Barcelona is going to build a road bridge which may be the cleanest bridge yet. Of course it’ll have pedestrian walks and bike paths, however, what makes the bridge really noteworthy is that it will clean the air.
Concrete is notoriously energy-intensive to create so any carbon offset is beneficial. The Barcelona bridge will make use of photocatalytic concrete.
But the real prize of this thing is its basic building material, photocatalytic concrete. The principal of photocatylitics is that ultraviolet light naturally breaks down dirt, both natural and synthetic. It’s that old adage about sunlight being the best disinfectant. Photocatalytic concrete is used with titanium dioxide, which helps accelerate the natural UV-breakdown process, turning the pollution into carbon dioxide, and oxygen and substances that actually belong in the atmosphere.
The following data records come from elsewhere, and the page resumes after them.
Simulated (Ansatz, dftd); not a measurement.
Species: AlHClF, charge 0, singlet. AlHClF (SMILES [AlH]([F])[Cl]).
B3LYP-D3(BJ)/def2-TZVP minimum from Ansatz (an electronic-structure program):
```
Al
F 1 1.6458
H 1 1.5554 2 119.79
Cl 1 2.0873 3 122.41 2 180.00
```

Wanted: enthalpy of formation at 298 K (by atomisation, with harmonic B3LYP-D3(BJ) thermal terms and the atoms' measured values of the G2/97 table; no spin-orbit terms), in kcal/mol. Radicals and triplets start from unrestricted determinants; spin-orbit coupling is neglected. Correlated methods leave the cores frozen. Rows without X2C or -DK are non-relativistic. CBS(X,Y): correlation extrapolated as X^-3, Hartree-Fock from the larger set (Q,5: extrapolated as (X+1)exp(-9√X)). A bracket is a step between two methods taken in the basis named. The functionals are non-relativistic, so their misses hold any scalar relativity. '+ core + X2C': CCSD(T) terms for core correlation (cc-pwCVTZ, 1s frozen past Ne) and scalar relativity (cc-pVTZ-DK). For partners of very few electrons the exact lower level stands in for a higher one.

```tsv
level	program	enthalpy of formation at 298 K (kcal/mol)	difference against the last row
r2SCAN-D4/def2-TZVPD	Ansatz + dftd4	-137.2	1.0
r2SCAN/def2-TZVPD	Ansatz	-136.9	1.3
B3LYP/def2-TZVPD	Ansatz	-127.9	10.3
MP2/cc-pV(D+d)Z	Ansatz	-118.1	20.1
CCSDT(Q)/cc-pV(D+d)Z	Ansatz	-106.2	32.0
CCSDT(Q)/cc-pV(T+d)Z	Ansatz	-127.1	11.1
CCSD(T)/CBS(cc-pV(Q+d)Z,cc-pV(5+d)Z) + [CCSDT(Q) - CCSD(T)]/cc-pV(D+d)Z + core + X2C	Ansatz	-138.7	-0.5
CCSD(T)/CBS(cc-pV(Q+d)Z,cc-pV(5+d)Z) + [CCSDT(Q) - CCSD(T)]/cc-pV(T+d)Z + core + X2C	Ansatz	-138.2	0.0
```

The actual process has to do with semiconductors and electrons and other things that you may or may not care to read about. (At any rate, the Concrete Society of the United Kingdom does a better job of explaining it.)
An air-cleaning bridge makes for a neat news story and a sci-fi-ish novelty that environmentalists can blog about. But the important point is that Barcelona has taken a piece of infrastructure that exists solely to accommodate car culture, and re-invented it to partially offset the effects of car pollution.